• Bay Area’s first freeze, more to come (SF Chronicle)

    First fog, then wind and now freezing cold. Last week’s Great Basin storm that brought thick fog and high winds to the Bay Area has now moved on, leaving a patch of chilly air most of the region.

  • Port of Oakland calls on community to avoid Occupy shutdown (Bay Area News Group)

    The Port of Oakland, bracing for a blockade on Dec. 12, has sent an open letter to the community pleading to keep the facility open. In a full-page ad that ran Sunday in the Oakland Tribune, the Board of Port Commissioners calls the shutdown proposed by the Occupy movement a “bad idea.” “Another shutdown will only make things worse–diverting cargo, tax revenue, and jobs to other communities. It will hurt working people and harm our community,” according to the letter, signed by the board’s president Pamela Calloway and two other members.
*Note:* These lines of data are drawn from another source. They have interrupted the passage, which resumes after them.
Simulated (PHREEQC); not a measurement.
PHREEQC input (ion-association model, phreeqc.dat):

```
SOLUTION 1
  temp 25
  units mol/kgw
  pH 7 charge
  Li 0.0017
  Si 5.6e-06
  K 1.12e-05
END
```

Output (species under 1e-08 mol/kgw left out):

  • Relocating SF Occupy camp not cheered in Mission (Matier & Ross, SF Chronicle)

    …[Jane] Kim and her fellow progressive supervisors have been big supporters of the Occupy movement and its right to camp out in Justin Herman Plaza. But the prospect of an Occupy takeover of an abandoned school site on Mission Street is bringing out the NIMBYs in force.

  • Possible outbreak of ‘Blue Flu’ behind spike in San Jose police sick days (SJ Mercury News)

    San Jose police officers are calling in sick far more than ever before — and it’s probably not just the sniffles. The yearlong, pronounced spike in sick time — up an astonishing 40 percent from the year before — comes during a stressful season of layoffs, pay cuts and talk of major pension reform. It’s also occurring as the city is suffering its highest level of homicides in 14 years, even as the department has been slashed to its lowest staffing level in two decades.

  • Poll shows Brown still rates high, but unpopular cuts loom (Sacramento Bee)

    Gov. Jerry Brown’s public approval rating is still relatively high after almost a year in office, but it has slipped slightly, and the specter of additional spending cuts could erode it further, according to a new Field Poll.

  • SF Mayor Ed Lee to face biggest challenge yet: negotiating salary contracts (SF Examiner)

    Mayor Ed Lee will put his stamp on the largest component of San Francisco’s budget next year when most of The City’s labor contracts come up for renegotiation. When unions representing nurses, gardeners, engineers, lawyers, deputy sheriffs, public works employees and others sit down for contract talks, the bottom line will affect city finances for years to come.

  • Santa Clara police captain named first woman to lead San Rafael Police dept. (Marin Independent Journal)

    San Rafael officials announced Friday that Diana Bishop, a captain in the Santa Clara Police Department, has been selected to be San Rafael s next chief of police. Bishop, 50, will be the first woman to run San Rafael s 87-employee department and will start her new job Jan. 9.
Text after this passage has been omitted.